Apache Corporation (NYSE, Nasdaq: APA) said on Thursday that multiple actions are being taken in response to the current oil price environment. The company reduced its 2020 capital investment plan to a range of $1.0 billion to $1.2 billion from a previous range of $1.6 billion to $1.9 billion.
Over the coming weeks, the company will reduce its Permian rig count to zero, limiting exposure to short-cycle oil projects. Activity reductions are also planned in Egypt and the North Sea.
In Suriname, upon the conclusion of operations at the Sapakara West-1 exploration well, the company will proceed, as planned, to a third exploration prospect. John J. Christmann IV, CEO and President of the company has said so far results from the Sapakara West-1 prospect are encouraging.

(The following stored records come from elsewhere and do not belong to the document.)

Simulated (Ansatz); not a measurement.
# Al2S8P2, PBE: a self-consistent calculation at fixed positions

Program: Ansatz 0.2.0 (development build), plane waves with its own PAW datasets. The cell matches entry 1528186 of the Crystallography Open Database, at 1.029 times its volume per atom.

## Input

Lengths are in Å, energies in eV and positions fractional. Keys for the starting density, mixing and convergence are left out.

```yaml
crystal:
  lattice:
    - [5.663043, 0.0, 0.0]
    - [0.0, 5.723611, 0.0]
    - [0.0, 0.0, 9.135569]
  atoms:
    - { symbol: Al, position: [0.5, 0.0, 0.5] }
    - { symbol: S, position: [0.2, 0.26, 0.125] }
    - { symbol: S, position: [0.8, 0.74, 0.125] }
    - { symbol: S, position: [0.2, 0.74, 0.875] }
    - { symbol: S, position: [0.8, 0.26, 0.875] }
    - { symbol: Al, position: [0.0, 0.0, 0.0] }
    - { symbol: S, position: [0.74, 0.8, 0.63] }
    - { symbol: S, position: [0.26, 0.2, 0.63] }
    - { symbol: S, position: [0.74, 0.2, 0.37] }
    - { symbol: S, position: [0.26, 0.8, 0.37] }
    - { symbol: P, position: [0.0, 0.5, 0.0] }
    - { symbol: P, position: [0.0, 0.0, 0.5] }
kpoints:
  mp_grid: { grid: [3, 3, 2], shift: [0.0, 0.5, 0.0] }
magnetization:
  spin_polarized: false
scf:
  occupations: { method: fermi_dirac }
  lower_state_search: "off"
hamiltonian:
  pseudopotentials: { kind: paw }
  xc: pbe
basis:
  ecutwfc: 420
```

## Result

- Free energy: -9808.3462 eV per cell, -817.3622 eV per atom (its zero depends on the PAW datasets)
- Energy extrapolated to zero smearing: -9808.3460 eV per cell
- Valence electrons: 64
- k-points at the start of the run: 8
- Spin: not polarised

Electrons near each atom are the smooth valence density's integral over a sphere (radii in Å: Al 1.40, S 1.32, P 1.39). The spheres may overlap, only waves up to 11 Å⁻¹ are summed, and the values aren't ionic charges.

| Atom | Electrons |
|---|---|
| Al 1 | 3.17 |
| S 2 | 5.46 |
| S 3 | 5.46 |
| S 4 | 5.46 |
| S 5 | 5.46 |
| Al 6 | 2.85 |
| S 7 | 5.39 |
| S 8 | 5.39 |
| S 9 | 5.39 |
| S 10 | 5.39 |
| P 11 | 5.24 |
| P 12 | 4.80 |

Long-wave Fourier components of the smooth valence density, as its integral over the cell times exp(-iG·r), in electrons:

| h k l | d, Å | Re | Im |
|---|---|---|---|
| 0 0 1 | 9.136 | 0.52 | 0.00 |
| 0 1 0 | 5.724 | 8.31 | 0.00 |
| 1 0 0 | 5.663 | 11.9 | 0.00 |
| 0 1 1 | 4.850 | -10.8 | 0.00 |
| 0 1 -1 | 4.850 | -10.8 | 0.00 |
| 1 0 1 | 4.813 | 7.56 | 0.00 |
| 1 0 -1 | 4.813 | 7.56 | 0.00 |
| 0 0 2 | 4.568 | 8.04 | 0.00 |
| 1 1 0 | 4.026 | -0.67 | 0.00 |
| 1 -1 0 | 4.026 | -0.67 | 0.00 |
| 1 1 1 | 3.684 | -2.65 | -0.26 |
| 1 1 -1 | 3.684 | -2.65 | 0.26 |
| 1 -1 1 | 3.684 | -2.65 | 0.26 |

Apache said its board of directors has approved a reduction in the company’s quarterly dividend per share from $0.25 to $0.025, effective for all dividends payable after today, March 12, 2020. The company will use the $340 million of cash retained annually from the dividend reduction to further strengthen its financial position. Apache has ample liquidity through its $4 billion undrawn revolver and considerable flexibility to manage the $937 million of bonds maturing between February 2021 and January 2023.
“We are significantly reducing our planned rig count and well completions for the remainder of the year, and our capital spending plan will remain flexible based on market conditions,” said Christmann. “We are also further reducing operating and overhead costs as we continue to implement our corporate redesign program, which began in the fall of 2019. These decisive actions will benefit Apache as we navigate these challenging market conditions.”
On January 7 Apache announced that it had made a significant oil discovery at the Maka Central-1 well drilled offshore Suriname on Block 58. The well was drilled using the drillship Noble Sam Croft with Apache as operator holding a 50% working interest and Total holding a 50% working interest.